I am curious to know if the system for receiving goods purchased online has improved since I was last there. It used to be that both Royal Mail and Couriers would attempt to deliver parcels to your home address, which is not much good if you are at work. It was then a royal hassle trying to sort out collection at a collection depot that is open inconvenient hours.

In Norway all parcels gets sent straight to the local post office without any attempt to deliver to your home address. The post offices are mostly in stores that open late, and the tracking and receipt of packages is all done on an iphone app.

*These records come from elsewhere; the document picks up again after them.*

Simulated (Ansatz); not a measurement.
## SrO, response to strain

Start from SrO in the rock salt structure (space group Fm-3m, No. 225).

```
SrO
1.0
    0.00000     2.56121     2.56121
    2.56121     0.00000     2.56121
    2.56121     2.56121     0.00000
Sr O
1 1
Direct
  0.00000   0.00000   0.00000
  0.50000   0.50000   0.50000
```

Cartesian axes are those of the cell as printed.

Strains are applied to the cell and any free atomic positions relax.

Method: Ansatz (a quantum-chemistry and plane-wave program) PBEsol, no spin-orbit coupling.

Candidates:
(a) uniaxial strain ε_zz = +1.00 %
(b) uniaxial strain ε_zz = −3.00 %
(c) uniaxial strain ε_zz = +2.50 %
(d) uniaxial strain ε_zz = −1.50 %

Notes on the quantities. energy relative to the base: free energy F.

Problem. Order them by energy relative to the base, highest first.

How do people do it in UK now? Is the default option to have the parcels sent to your workplace? If walking to work that is not particularly convenient, especially if it is a 30kg amplifier.
 
Collect plus do a drop off and collect from service - there are a few 'corner' shops near me that offer this. Many of the more up market couriers have drop off points too.
I have my local post office as a collection point for some orders, ie from amazon.
I imagine there are many more similar options...
 
Collect plus do a drop off and collect from service - there are a few 'corner' shops near me that offer this. Many of the more up market couriers have drop off points too.
I have my local post office as a collection point for some orders, ie from amazon.
I imagine there are many more similar options...

Thanks, so you specify the address of the collection point as the delivery address?
Would you trust them for something expensive?

The nice thing about the norwegian system is that you always specify your home address as the delivery addess and it automatically gets routed to the closest post office.
 
The default delivery option is not my workplace. Ordering on eBay I use Argos, open from 8.00 to 22.00. Ordering from Hifi shops, use different couriers that can have various different options including “safe place” or neighbour or a shop.
 
There is no one size fits all system as in Norway. Some shops will allow collection from their local store. Some competing delivery services have collection from some local store options. What is available differs purchase by purchase. For example a lot of Ebay purchases have collection from a local branch of Argos as an option. That is convenient for me but when I bought an item from Argos on line they would not allow me to collect it from a branch of Argos which was the main reason I bought from them. It's a bit better now than a few years ago but I still find I have to work hard to avoid 'signed for' items being left under a hedge and 'signed for' by the delivery driver.This country does not seem to be as advanced as Norway.
 
depends on the courier postal service.

Many retailer use a service like Collect+, parcel force leave my parcels at the local post office down the bottom.of my road.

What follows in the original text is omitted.